Editor’s note: The San Francisco Business Times produces an annual list of the 100 fastest-growing companies in the Bay Area. Here’s an interview with the No. 1 company for 2022. Click here to read about others on list.
In November 2021, bitcoin reached a record high of $68,000. A few months later it had plunged in value, followed by dramatic price falls in other digital assets. Several digital currency exchanges went out of business as investors scrambled to retrieve their funds.
Against these swirling headwinds, our fastest-growing company has racked up some incredible growth figures.
Uphold, a multiasset digital trading platform based in Marin County, was founded in 2014. It has more than 1.7 million customers and revenue that has increased from $11 million in 2019 to $257 million in 2021.
This growth appears even more remarkable given some of the recent challenges the company has faced. In May 2021, it parted ways with its chief compliance officer amid allegations of the fraudulent misdirection of bitcoin worth $700,000. Then in February 2022, J.P. Thieriot stepped down as CEO.
His replacement, Simon McLoughlin, is confident that the company will weather the storms in the digital asset markets and continue to grow.
Congratulations on being our fastest-growing company. How do you reflect on that? I think it’s amazing and I think it shows the power of when you’ve got a business that has global distribution and financial content that people want to interact with. And when you’ve got a very friction-free way of onboarding people, guess what? Things can scale very, very quickly.
Will volatility in digital markets impact future growth? This year, the market’s been more difficult, but we’re still going to have a good year, given the climate, because of the scale and reach of the operation. This year we’ll still be five times bigger than we were in 2020.
What’s it been like working in this space given all the recent tumult? You’re basically sailing through a hurricane. I think we are lucky in the sense that we’re differentiated. One of the things we’re very strong on is alt coins. The other thing that’s helped us, and this is in many ways the most interesting part of our business, is enterprise adoption of cryptocurrencies for payments.

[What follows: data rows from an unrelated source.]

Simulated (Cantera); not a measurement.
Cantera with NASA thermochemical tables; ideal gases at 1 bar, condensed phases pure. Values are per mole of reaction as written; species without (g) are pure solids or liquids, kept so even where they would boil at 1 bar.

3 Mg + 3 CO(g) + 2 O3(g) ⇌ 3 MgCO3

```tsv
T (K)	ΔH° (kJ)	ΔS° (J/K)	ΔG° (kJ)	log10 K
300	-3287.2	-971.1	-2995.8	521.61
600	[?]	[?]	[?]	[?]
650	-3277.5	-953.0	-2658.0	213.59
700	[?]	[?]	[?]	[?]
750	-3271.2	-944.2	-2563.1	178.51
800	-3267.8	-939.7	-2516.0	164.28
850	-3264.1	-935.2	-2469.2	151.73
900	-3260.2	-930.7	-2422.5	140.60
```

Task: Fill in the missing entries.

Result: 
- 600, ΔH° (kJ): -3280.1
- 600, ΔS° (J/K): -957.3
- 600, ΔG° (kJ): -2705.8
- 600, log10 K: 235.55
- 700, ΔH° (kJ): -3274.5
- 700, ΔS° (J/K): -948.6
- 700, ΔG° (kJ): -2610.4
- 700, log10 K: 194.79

What else sets you apart? We don’t have our own order book. We’re connected into 28 underlying exchanges. When somebody places an order, we smart route the order to be most price efficient. Secondly, you get superior liquidity. There have been instances recently — Luna’s a good example — where exchanges had trouble sourcing liquidity when people were trying to sell. Because we had access to 28 order books, we’re able to provide customers with liquidity when it matters.
How are you preparing for increased regulation of digital assets? Some prices have fallen significantly. But that’s not the real story. The real story of this year is that for the first time regulators in this space, instead of standing on the sidelines, hoping it would all go away, are now busy making rules.
In Europe and the U.K., NFTs will shortly be able to represent financial transactions. It’s a huge step forward. It means that NFTs are a thing recognized by law. So we are hiring to support a major push into NFTs. We are preparing for an era when a lot of regulated securities will go onto the blockchain.
What else are you doing to keep customers informed? The origin of Uphold — it was set up in the aftermath of the 2008 financial crash — is the concept of radical transparency. So we are the only platform in the world that publishes our customers’ assets and our liabilities to customers in real time, on a public website. So you know your money’s there if you want to get it. We don’t lend it out to any third party. And we show you literally on a public website in real time that we are holding this many bitcoin and these are our obligations.
What new clients have you worked with recently? We’ve won contracts with some well known gaming companies such as Mythical Games, IMVU and others. We are helping them move from a Web 2.0 model to Web 3.0. What that means is they’re swapping out in-game digital assets that have no value outside the game into NFTs. Gamers can buy NFTs, which endow them with special powers.
Will the reputation of digital assets improve? Everybody thinks about cryptocurrencies as a vehicle for speculation. That’s a byproduct. That’s not the purpose of blockchain technology. And I think the next three to five years are going to see the serious adoption of the technology for real world purposes.
How much further does this technology have to go? If you draw an analogy with the internet, I think we’re in 1997. And just as the tech boom went through a brush fire, that weeded out a lot of the weaker players. For the firms that are still standing, it’s never looked brighter because what’s held it back up to now is a lack of regulatory clarity.
I think there’s a very clear recognition now that digital assets are here to stay. Blockchain technology is here to stay. And if you’re a corporation in this space, you’re thinking this is actually a technology I can adopt because there are rules that are sanctified. So I think the next three to five years is going to be incredibly interesting for this sector because you’ll get true adoption of blockchain technology for the purpose for which it was intended, which is utility and moving money more efficiently.